Take a tour of San Antonio’s King William Historic District for a peek into the city’s first suburb, settled by wealthy German merchants in the late 1800s. Stroll throughout the 25 blocks of historical mansions—many of which have been converted to shops, cafés, and museums—to admire the district’s Greek Revival, Victorian, and Italianate architecture.
Highlights of the King William Historic District, once affectionately nicknamed Sauerkraut Bend for its German influence, include the Guenther House and Pioneer Flour Mills, Villa Finale, and Edward Steves Homestead. Many of these offer paid tours or quaint cafés.
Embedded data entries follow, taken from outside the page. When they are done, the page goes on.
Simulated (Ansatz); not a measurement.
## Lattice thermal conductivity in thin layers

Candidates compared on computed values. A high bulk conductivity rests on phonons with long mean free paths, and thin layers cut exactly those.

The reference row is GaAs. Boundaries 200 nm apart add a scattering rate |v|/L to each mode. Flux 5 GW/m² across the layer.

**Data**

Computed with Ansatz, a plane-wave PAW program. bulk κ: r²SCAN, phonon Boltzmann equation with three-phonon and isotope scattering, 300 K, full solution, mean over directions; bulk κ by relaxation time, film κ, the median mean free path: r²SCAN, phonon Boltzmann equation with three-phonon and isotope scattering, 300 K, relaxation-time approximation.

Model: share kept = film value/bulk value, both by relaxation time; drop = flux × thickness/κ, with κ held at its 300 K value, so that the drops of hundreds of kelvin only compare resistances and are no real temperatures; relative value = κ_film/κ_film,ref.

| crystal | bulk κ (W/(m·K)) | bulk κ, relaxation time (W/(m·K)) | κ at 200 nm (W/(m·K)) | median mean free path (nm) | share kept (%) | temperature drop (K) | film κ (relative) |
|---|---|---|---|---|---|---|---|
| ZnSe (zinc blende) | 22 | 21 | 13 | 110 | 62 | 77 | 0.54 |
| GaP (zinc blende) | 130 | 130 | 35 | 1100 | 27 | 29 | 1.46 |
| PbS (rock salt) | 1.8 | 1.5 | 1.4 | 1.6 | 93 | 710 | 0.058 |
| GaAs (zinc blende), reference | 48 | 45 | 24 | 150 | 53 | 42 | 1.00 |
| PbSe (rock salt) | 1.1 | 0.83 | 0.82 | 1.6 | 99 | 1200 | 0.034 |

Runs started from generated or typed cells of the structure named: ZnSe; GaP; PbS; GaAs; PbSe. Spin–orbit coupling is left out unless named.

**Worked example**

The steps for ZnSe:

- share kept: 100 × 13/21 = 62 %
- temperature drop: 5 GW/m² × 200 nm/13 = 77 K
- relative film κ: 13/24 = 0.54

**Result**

The best way to familiarize yourself with the King William Historic District is through a guided tour. You can take a walking tour, a scooter tour, or a hop-on-hop-off bus or trolley tour that will allow you to cover several key sights around the city. Some tours include a San Antonio River Walk cruise.
Things to Know Before You Go
- The King William Historic District is a must-do for fans of architecture and history.
- Plan to spend about two to three hours for a walking tour of the district.
- Some of these historical buildings have limited wheelchair accessibility.
How to Get There
The King William Historic District is located south of downtown San Antonio, and King William Street is its main thoroughfare. Madison and City streets run parallel to the east and west, with Turner Street on the north and Guenther Street to the south. Take the VIA Metropolitan Transit city buses or Blue Line Trolley to South Alamo and South St. Mary’s streets or Market and Alamo streets. You can also rent a bicycle from bike-sharing stations around the city.
When to Get There
King William Historic District homes that offer tours, as well as museums, shops, and restaurants, all have varying hours, so check before you go. Generally, house tours run from late morning to early afternoon (from about 10am to 3pm), and houses may be closed for holidays and special events, so plan your itinerary accordingly to avoid disappointment.
Did You Know?
The King William Historic District is home to the oldest continuously operating flour mill in the state of Texas. Carl Guenther immigrated to Texas from Germany in 1851 and established the Pioneer Flour Mills in 1859. King William Street was named for Kaiser Wilhelm I of Prussia, a reflection of the cultural influence of German settlers in Texas in the 1800s.